The third track Regret is when I really started to pay attention to Astaroth. His rasped vocals are effective and, as I mentioned before, high enough in the mix to remain relevant to the ambience of the track. (Ugh Mason you poncey idiot!) The track hits a pinnacle after a spoken passage. A guitar refrain repeats whilst Astaroth lets all the pain of mankind erupt from his larynx. It has the soaring beauty of the refrain from Fragile Dreams by Anathema and causes my hand to hit the skip back button just as that track did.
Fatality (I feel I need to shout that in Mortal Kombat style) opens with clean melodic vocals. As such it reminds me more of Lacuna Coil or gothic metal of that ilk. Not a bad thing as it changes things up a little. The guitars on this track sound as though they have been lifted off the Disintegration recordings by Messrs Smith, Thompson and Co. Astaroth returns to his rasps pretty quickly but the melody remains.
Desolation – despite what the name may suggest – opens with a driving riff before taking off into a more blackened than bleakened musical journey.

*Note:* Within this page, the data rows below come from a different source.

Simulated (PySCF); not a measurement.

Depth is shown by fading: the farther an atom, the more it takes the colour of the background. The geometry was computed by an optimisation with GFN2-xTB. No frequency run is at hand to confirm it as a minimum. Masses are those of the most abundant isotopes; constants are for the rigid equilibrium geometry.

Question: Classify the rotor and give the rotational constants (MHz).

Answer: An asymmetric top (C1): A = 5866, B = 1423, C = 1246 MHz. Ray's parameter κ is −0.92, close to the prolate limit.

It would be folly to continue critiquing this album track by track. Morodh have put together an album to be listened to in its entirety. The atmosphere lasts throughout the running time and I have found it hard to differentiate tracks. Not because they all sound the same, far from it. More because I am enjoying being in the place that these Russians have transported me to , so much that I don’t want to think of the pieces as named MP3’s , just part of a textured musical experience (maaaaaan!)
Give it a listen . Bloody good it is.